Yes, groups like this really are your best bet for learning things...Plus, this is pretty helpful group, which seems to be more helpful, good natured and funny than any other tech group I belong to.
I did the same kind of thing with NT, but with DOS there was no online documentation until much later. So I got in the habbit of buying the Norton stuff (back when Peter Norton Computing was not owned by that lame Symantec...) I had his PC guru handbook, his assembly books, you name it. And of courese I had all of the Norton Utilities tools.
If you consider yourself a beginner, don't be afraid to read the man pages either... That's how I tought myself Unix ( way back when Bell Labs owned it ;-)
Looks like you really don't need much of that kind of thing with all of the tools built-in on a UNIX based system, which is great!
ls, more and grep I've used, both on NT and the various UNIX OSes I've tinkered with. Borland's grep port was very important in the Turbo C world, too.
Seriously... just pick a list of the more common commands... "ls, more, less, ps, find, grep", etc... and read the man pages..once you've mastered that small list, the rest come easy..
I'm going to have to figure out a scheme for that, which is a great idea. Thanks!
As for having to reload when you screw up... Do backups... learn to use tar and/or dump/restore. Set up your system up to use seperate filesystem for '/', '/usr', '/boot', etc.. and back those file systems up into files on /home or /data or /backups, etc ( or a tape drive if you have one).... and there's nothing wrong with having alternate roots and boots... so if you do miss something up, it becomes trivial to 'recover'. I try to regularly copy my filesystem backups to CDs. If you keep your file systems seperate.. / and /usr should easily fit onto a CD...

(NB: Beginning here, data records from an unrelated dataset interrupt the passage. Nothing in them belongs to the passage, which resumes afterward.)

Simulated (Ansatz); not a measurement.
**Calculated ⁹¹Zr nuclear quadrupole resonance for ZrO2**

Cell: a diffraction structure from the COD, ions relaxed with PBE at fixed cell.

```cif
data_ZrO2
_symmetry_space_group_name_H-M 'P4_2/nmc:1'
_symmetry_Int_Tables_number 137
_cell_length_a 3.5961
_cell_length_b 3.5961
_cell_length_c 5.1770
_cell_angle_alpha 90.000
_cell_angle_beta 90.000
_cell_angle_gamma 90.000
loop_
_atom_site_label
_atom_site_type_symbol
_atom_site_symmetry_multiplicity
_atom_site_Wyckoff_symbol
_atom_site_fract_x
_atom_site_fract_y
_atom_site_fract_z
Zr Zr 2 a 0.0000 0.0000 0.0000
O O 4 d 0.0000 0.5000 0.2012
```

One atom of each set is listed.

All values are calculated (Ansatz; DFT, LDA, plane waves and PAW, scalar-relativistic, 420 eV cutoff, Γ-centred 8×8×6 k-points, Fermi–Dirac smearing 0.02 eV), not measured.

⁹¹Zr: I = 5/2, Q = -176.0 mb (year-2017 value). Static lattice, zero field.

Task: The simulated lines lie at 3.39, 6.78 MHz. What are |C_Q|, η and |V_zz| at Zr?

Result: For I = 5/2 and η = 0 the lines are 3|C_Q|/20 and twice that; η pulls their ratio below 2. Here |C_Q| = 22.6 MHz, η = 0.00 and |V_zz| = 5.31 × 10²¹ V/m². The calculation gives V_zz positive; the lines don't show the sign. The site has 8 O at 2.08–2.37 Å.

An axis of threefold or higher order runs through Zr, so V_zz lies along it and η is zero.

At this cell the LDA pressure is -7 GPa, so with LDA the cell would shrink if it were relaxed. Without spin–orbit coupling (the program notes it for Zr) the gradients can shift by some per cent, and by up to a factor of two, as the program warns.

hahaha.. I can just imagine it. I thought carrying home CDs of endless directory trees full of docs and emails was odd. I guess not!
Also, I have a collection of files that are very dear to me... files that I would not want to lose.. Financial records, source code directories, etc... these get tar'd up, gpg encrypted, and scp'd off to friends computers via the net on a regular basis.. This way, if Nevada were to fall off the map, I could still recover this data. i.e. I'm doing 'offsite' backups. Nothing like having your valuable files backed up to 3 different continents to make you feel secure.
I use the at scheduler in NT all the time. I think it's really similar, so that should be another easier transition. Great idea!
Oh yeah, I almost forgot.. learn cron as well.. nothing like having your backups done automatically in the middle of the night.
Let's see, we have ruby, perl... Isn't there another gem stone I could learn? I like emeralds better... <LOL>
And finally... if you don't already know perl... it's time to learn it.. ( yes, I know, this is not linux specific ). There's just so much you can do with perl that it seems hard to administer a system without perl.
One of the guys I work with likes perl. I haven't taken a close look at it yet. Why, out of curiosity, would one choose perl over std. shell scripts, besides the fact that they hurt the brain trying to read them?